Head coach Adam Wilkinson gives final instructions before the Indians host Farmington Oct. 9. Photo: Dave Burnham
Wilkinson’s Young Indians Holding their Own
NEWINGTON - Adam Wilkinson’s passion for the game of soccer started when he was a youngster. Over the years, Wilkinson has picked up a wealth of experience playing and coaching the sport in his native England and across the pond. What he didn’t have, before he took over the Newington girls soccer program in 2013, was head coaching experience on the high school level.
Twelve games in, the Wethersfield resident is satisfied with the way the Indians’ season has progressed and the team’s 6-4-2 record.
“Coming in, I didn’t have any idea of the chemistry of the team. What I knew was that I had some talented, albeit young, players in the program. As the season has gone on, I’ve realized that the CCC West is by far the most competitive of the four divisions and there are very few ‘gimme’ games. With that being said, the girls have coped very well and have held their own in all games. Our main problem has been consistency and killing off games. So far, we’ve taken the lead in nine of our 12 games, yet have only won six of those nine despite out-shooting most of our opponents. I’ll chalk it up to having a young team and hopefully it stands us in good stead for the future,” said Wilkinson.
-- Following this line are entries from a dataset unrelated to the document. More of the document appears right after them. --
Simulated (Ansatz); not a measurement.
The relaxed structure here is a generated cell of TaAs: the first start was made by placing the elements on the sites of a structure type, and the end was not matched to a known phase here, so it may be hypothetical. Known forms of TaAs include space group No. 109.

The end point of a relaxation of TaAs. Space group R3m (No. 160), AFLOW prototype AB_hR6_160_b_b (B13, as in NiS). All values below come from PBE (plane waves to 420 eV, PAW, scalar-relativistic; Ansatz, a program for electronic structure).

“As far as systems of play, I require my players to work hard. It doesn’t matter how talented or raw you are, everyone can work hard. I also like my players to be flexible in the formations and styles they can play. Not every game is going to pretty. Sometimes playing ‘ugly’ is what’s required. Theoretically, I’d like my teams to get the ball down and beat teams with combination play and movement off the ball, but not every game works like that, particularly in high school, so I try to have my teams be able to adapt their games as the situation dictates.
“Going forward, we have lots of options that include depth, speed, strength and technique with a young but talented midfield that can supply them. Defensively, I have introduced a new system that players have taken a little time to adapt to. Couple that with not having the same depth as I do in my midfield and attacking ranks, and a few injuries have left us short in a few games,” according to Wilkinson, whose soccer resume includes playing professionally as a defender for Rochdale United Football Club in England and the Massachusetts Pioneers.
“Over the past few games, the players have settled into the new system and have come to look very solid and increasingly difficult to break down. I’ve gotten a great goal scoring output from my front three-- Kaila Lozada (nine goals), Brooke Hellman (five goals) and Mackenzie Luiz (five goals) and several assists from Juliana Santos in midfield who will always grab the headlines --but the midfield and defensive players behind them doing the ‘grunt work,’ as I like to call it, are equally important to the team.”
The Indians started the season with a 3-0 win over Bristol Central with Lozada, Kayla Larose and Hellman each finding the net. A 1-0 win over Simsbury followed before Wilkinson and company faced another Indians squad, from Farmington, with the FHS Indians prevailing, 6-1. Eight games later, Newington and Farmington met again, this time under the Alumni Field lights. Luiz put the NHS Indians up 1-0 with a goal eight minutes into the second half of the rematch Oct. 9. The game ended up deadlocked when Farmington scored the equalizer 11 minutes later. The Indians continued their tough play Oct. 11, with the host Hall Warriors needing overtime to secure a 1-0 victory.
Wilkinson, who authored an outstanding collegiate soccer career at Central Connecticut State University (1993-96) on a full scholarship, etched his name in the CCSU record book for most career appearances (80) and most career starts (78).
“CCSU was my opportunity to keep playing and get an education at the same time, and head coach Shaun Green’s summer camps were probably my first introduction to coaching,” Wilkinson said. “CCSU certainly opened up the path to coaching for me through the connections I made there.”
While at Central, Wilkinson met Steve Coxon, a former player who was coaching West Hartford Travel, and he became Coxon’s assistant. Wilkinson then reunited with former CCSU athletic trainer Paul Halford for a four-year stint with World Class Premier in Windsor before Coxon’s offer to come on board with the Connecticut Wolves proved too good to refuse. The Connecticut Wolves, which got its start as a premier club for girls back in 1999, has evolved into Connecticut Football Club, a full service soccer club for boys and girls that offers programs to players of all levels from women’s and men’s semi-professional teams to Youth Developmental Programs. Wilkinson has been a part of CFC for a dozen years, coaching girls’ teams.